The History of the Wardian Case

Wardian case inventor Nathaniel Bagshaw Ward

Nathaniel Bagshaw Ward (1791-1868) was a physician and amateur naturalist.

Like most Victorians, Ward loved ferns. When he was younger, he wanted to make an old wall covered with ferns and moss.

He created an elaborate fern wall, but all the ferns died despite his efforts to keep the plants alive. He thought the polluted air of London was to blame.

In the summer of 1829, he buried a Sphinx moth chrysalis in some leaf mold and put it inside a wide mouth glass jar so he could watch the chrysalis transform into a moth. That’s what Victorians did instead of looking at their smart phones.

While he was waiting for the insect to transform, he noticed moisture condensed on the surface of the glass and then returned back to the soil.

About a week before the insect’s transformation, a fern seedling and blade of grass started growing in the jar. After all the effort he gave to his fern wall, Dr. Ward was shocked to see a fern seedling spontaneously appear in the jar.

This gave Dr. Ward an idea.

He created an enclosed glazed case to keep plants growing. If these cases worked, all his plant hunting friends could use them to transport live plants across the world. At the time, most plants never survived their journey back home.

To prove out his design, Ward filled two cases with ferns, grasses, etc. and sent them to Sydney, Australia in June 1833. Ward’s friend Capt. Mallard was in charge of transporting the cases and when they arrived in Sydney, Capt. Millard confirmed the plants were alive.

In February 1884, the cases were refilled with plants from Sydney and sent back to England. After an eight month journey, they arrived in England. The plants survived the return trip.

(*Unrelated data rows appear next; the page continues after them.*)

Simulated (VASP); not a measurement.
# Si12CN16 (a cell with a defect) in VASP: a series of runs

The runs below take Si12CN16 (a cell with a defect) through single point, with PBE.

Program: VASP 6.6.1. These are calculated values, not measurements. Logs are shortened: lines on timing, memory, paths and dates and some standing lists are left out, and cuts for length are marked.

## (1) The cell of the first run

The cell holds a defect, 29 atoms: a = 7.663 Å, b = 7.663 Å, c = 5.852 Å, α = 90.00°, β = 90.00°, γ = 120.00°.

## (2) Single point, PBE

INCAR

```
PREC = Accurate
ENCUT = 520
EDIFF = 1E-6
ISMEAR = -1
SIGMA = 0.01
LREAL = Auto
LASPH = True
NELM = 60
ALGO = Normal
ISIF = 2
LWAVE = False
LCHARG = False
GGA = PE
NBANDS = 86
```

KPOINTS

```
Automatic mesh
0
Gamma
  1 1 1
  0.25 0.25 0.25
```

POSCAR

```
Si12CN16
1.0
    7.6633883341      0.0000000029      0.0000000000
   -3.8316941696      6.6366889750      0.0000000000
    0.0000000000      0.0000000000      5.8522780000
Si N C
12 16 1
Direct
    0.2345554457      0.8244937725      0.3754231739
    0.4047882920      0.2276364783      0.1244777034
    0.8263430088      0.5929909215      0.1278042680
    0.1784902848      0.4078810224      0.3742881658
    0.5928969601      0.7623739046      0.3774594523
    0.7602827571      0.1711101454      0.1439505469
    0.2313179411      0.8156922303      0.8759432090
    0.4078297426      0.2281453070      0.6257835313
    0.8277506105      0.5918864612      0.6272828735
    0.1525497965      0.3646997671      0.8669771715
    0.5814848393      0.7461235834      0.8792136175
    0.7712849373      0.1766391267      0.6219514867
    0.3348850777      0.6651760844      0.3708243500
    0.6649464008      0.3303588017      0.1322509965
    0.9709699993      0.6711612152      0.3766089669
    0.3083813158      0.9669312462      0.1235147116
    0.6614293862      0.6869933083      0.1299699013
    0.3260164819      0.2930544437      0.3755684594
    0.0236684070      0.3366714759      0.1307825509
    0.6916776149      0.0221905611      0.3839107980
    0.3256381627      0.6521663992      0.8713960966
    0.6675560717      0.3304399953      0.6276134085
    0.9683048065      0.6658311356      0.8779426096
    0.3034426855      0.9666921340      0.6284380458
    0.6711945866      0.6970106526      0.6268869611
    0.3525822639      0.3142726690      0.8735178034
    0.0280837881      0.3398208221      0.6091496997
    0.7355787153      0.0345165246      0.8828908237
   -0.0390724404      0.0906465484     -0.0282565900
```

The rest is history. The case became known as the Wardian case, named after its inventor.

The Wardian Case Moved Plants Across the Globe

In the nineteenth century, plant hunters traveled long distances to find new plants for cultivation.

Keeping plants alive during a ship voyage was challenging. Salt air, extreme temperatures and lack of fresh water made it hard for plants to live. Most of the plants collected on plant-hunting trips never survived the journey home.

That changed with the introduction of the wood and glass case developed by Dr. Nathaniel Bagshaw Ward. His case, the wardian case, allowed plants to be safely transported over long distances.

It was a simple but effective design.

The case acted like a miniature greenhouse in the form of a rectangular box, typically made of glass and wood, with a removable lid. The bottom of the box contained a layer of gravel and soil.

Plants were placed in the soil, and the box was sealed with a lid, creating a micro climate that was ideal for growing plants.

A Simple Case with Big Global Impact

The influence of the Wardian case can’t be understated.

Although the cases allowed for the safe transport of plants, there was a dark side. The cases inadvertently spread invasive species. And because the cases transported cash crops like tea, sugar, rubber, and cotton, there was an incredible human toll.

I don’t think Dr. Ward imagined the global impact his simple wood and glass case would make. It’s remarkable.